Events or crimes on public record don’t need consent to produce legally. Morally and ethically, it’s disturbing that production companies make money off the pain and trauma the victims and their families have experienced, especially when they’re excluded from the process. One scene from the Netflix series depicts a nearly identical re-enactment of an emotional court statement issued by Rita Isbell, the sister of Errol Lindsey, one of Jeffrey Dahmer’s victims. Isbell, who was never contacted before the production of the series, shared her thoughts with Insider:

When I saw some of the show, it bothered me, especially when I saw myself — when I saw my name come across the screen and this lady saying verbatim exactly what I said. 

If I didn’t know any better, I would’ve thought it was me. Her hair was like mine, she had on the same clothes. That’s why it felt like reliving it all over again. It brought back all the emotions I was feeling back then.
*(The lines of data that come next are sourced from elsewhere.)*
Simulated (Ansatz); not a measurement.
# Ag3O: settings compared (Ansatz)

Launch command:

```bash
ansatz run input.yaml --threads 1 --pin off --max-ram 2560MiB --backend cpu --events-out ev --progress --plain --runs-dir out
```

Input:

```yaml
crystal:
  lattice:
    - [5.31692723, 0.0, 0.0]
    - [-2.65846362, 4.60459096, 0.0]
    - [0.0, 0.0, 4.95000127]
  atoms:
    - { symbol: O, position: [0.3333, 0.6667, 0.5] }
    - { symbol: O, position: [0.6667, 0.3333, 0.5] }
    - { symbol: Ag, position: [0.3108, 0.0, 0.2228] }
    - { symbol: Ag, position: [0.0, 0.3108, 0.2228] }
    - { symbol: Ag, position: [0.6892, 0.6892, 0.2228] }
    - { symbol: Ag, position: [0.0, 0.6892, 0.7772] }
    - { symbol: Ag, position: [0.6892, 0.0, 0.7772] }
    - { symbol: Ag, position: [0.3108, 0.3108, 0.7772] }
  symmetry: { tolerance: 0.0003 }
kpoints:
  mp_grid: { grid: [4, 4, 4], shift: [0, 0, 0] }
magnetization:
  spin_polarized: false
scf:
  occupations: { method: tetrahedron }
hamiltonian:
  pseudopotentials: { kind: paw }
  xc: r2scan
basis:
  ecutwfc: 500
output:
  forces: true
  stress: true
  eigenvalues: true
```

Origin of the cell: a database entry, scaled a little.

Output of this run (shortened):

I was never contacted about the show. I feel like Netflix should’ve asked if we mind or how we felt about making it. They didn’t ask me anything. They just did it.”

Rita Isbell, Insider

But it’s all the more twisted that our society obsesses on violence inflicted on others – especially women and other marginalized groups – and fails to protect them in everyday life. Serial killers like Jeffrey Dahmer often focused on people they believed wouldn’t be missed – marginalized individuals already cast aside in society. And the data tracks – violence against LGBTQ+ people – especially those of color – has been growing over the past few years. LGBTQ+ people are four times more likely to be victims of a violent crime than straight people (Williams Institute). In this group, trans and gender nonconforming people are most likely to experience harm (HRC). 

Stories of violence against marginalized people are less likely to be reported. Prominent news anchor Gwen Ifill referred to this as “missing white woman syndrome,” “the media’s seeming fascination with covering missing or endangered white women — like Gabby Petito, Laci Peterson, or Natalee Holloway — and its seeming disinterest in cases involving missing people of color” (NPR).

Just last week, 22-year-old Dasia Johnson was brutally murdered by her abusive ex-boyfriend. She was missing for a week before her body was found dismembered and stuffed into two suitcases in her apartment in Cypress Hills, Brooklyn. Johnson, a victim of domestic violence, had a restraining order against her ex, and neighbors repeatedly called the cops after previous incidences of violence (NYPost). Currently, her ex is still at large. Despite the gruesome severity of the crime, most major news outlets have failed to report it, sparking outrage on social media (Twitter).

Our society prefers to capitalize on the deaths of marginalized people but refuses to protect them while they’re alive.

Some victims’ families will willingly participate in media around true crimes, like those often seen in cold or unfinished cases. Even with informed consent, consider what it says about us that, as a society, we must rely on media to seek justice. We must do more today to ensure that harm experienced by the most marginalized never becomes trivialized, especially after they’re unfairly taken from this world.